BRIEF DESCRIPTION OF THE DRAWINGS
[0023] Example embodiments of the present invention will become
more apparent by describing in detail example embodiments of the
present invention with reference to the accompanying drawings, in
which:
[0024] FIGS. 1 and 2 are conceptual diagrams for explaining a
method of performing a database search using relevance feedback
according to an example embodiment of the present invention;
[0025] FIGS. 3 and 4 are flowcharts of a method of performing a
database search using relevance feedback according to an example
embodiment of the present invention;
[0026] FIG. 5 illustrates tables used in the method of performing a
database search using relevance feedback according to an example
embodiment of the present invention;
[0027] FIG. 6 is a graph showing an efficiency experiment result in
a training process of a method of performing a database search
using relevance feedback according to an example embodiment of the
present invention;
[0028] FIG. 7 is a graph showing an efficiency experiment result in
a prediction process of a method of performing a database search
using relevance feedback according to an example embodiment of the
present invention; and
[0029] FIG. 8 is a graph showing an accuracy experiment result of a
method of performing a database search using relevance feedback
according to an example embodiment of the present invention.

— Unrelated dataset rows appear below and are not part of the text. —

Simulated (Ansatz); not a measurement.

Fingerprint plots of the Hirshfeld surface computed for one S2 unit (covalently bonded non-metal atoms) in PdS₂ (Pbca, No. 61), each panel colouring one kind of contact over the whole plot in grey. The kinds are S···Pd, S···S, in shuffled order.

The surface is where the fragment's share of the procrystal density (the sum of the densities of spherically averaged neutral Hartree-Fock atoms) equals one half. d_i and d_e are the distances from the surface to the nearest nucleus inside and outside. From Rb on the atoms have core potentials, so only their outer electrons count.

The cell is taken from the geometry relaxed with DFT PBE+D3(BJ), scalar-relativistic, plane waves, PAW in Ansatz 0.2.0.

DESCRIPTION OF EXAMPLE EMBODIMENTS
[0030] Example embodiments of the present invention are disclosed
herein. However, specific structural and functional details
disclosed herein are merely representative for purposes of
describing example embodiments of the present invention, however,
example embodiments of the present invention may be embodied in
many alternate forms and should not be construed as limited to
example embodiments of the present invention set forth herein.
[0031] Accordingly, while the invention is susceptible to various
modifications and alternative forms, specific embodiments thereof
are shown by way of example in the drawings and will herein be
described in detail. It should be understood, however, that there
is no intent to limit the invention to the particular forms
disclosed, but on the contrary, the invention is to cover all
modifications, equivalents, and alternatives falling within the
spirit and scope of the invention. Like numbers refer to like
elements throughout the description of the figures.
[0032] It will be understood that, although the terms first,
second, etc. may be used herein to describe various elements, these
elements should not be limited by these terms. These terms are only
used to distinguish one element from another. For example, a first
element could be termed a second element, and, similarly, a second
element could be termed a first element, without departing from the
scope of example embodiments. As used herein, the term "and/or"
includes any and all combinations of one or more of the associated
listed items.
[0033] The terminology used herein is for the purpose of describing
particular embodiments only and is not intended to be limiting of
example embodiments. As used herein, the singular forms "a," "an"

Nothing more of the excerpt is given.